Over the next three weeks I’m going to address Relationship Building. This week’s focus is on Reading others and Building Rapport. While the majority of people can learn the nuts and bolts of relationship building, focusing on some basic techniques that can be learned is a must. The main ones, in no particular order, are:
- Read: “Read” people well.
- Rapport: Develop rapport with others.
- Finesse: Have with finesse; i.e. handle conversations and activities in a cordial manner.
- Conflict Resolution: Resolve negative issues and conflicts without too much friction.
- Support Co-Op: Gain the support and cooperation in working towards a common goal.
Reading People: All about Body Language Body language is the meaning behind the words or the “unspoken” language. Surprisingly, studies show that only up to an estimated 10 percent of our communication is verbal. The majority of the rest of communication is unspoken. This unspoken language isn’t rocket science. However, there are some generalizations or basic interpretations that can be applied to help with the understanding or translating of these unspoken meanings. Here are some basics below:
- Smile – People like warm smiles. Think of a heartfelt warm-fussy, maybe your favorite pet, and smile.

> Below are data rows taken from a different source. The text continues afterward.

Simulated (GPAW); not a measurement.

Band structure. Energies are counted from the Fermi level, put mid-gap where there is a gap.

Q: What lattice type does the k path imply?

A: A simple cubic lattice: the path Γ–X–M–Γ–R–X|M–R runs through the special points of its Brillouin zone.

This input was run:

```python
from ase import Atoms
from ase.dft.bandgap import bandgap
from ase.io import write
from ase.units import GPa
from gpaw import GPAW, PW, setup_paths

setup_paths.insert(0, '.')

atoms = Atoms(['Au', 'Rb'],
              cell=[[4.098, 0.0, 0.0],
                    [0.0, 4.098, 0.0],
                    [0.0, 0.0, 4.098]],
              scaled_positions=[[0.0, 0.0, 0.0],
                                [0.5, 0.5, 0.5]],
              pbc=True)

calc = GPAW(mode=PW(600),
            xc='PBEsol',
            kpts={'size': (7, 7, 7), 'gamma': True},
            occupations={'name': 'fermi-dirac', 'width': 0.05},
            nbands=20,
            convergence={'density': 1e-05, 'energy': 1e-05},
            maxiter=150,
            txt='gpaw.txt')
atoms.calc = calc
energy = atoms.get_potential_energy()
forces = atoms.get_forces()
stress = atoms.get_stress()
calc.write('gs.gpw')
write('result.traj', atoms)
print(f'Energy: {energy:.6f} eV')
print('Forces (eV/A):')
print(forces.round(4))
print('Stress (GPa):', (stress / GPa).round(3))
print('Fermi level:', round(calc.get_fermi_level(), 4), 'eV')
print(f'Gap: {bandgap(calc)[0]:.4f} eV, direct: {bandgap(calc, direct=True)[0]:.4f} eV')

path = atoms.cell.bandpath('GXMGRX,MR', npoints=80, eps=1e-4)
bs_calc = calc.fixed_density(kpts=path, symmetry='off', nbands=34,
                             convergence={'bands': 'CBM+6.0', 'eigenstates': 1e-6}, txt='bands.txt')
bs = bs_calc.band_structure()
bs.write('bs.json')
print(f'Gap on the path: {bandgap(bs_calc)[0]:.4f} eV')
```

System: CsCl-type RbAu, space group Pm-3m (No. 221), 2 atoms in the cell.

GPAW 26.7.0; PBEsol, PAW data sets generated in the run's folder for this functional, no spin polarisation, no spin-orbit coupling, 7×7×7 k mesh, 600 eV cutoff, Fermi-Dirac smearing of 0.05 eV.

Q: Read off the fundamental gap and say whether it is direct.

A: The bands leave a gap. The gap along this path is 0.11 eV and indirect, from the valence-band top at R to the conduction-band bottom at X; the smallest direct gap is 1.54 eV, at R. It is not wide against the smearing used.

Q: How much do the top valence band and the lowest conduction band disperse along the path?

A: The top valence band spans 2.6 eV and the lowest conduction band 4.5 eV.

- Eyes – -If you don’t look someone in the eyes while speaking, this can be interpreted as dishonesty or hiding something. Likewise, shifting eye movement or rapid changing of focus/direction can translate similarly. If more than one person is present in a group, look each person in the eye as you speak, slowly turning to face the next person and acknowledge him or her with eye contact as well. Continue on so that each person has felt your warm, trusting glance. Some suggest beginning with one person and moving clockwise around the group so that no one is missed, and so that you are not darting around, seemingly glaring at people.
- Attention Span / Attitude – Other people can tell what type attitude you have by your attention span. If you quickly lose focus of the other person and what is being said, and if your attention span wanders, this shows through and makes you seem disinterested, bored, possibly even uncaring.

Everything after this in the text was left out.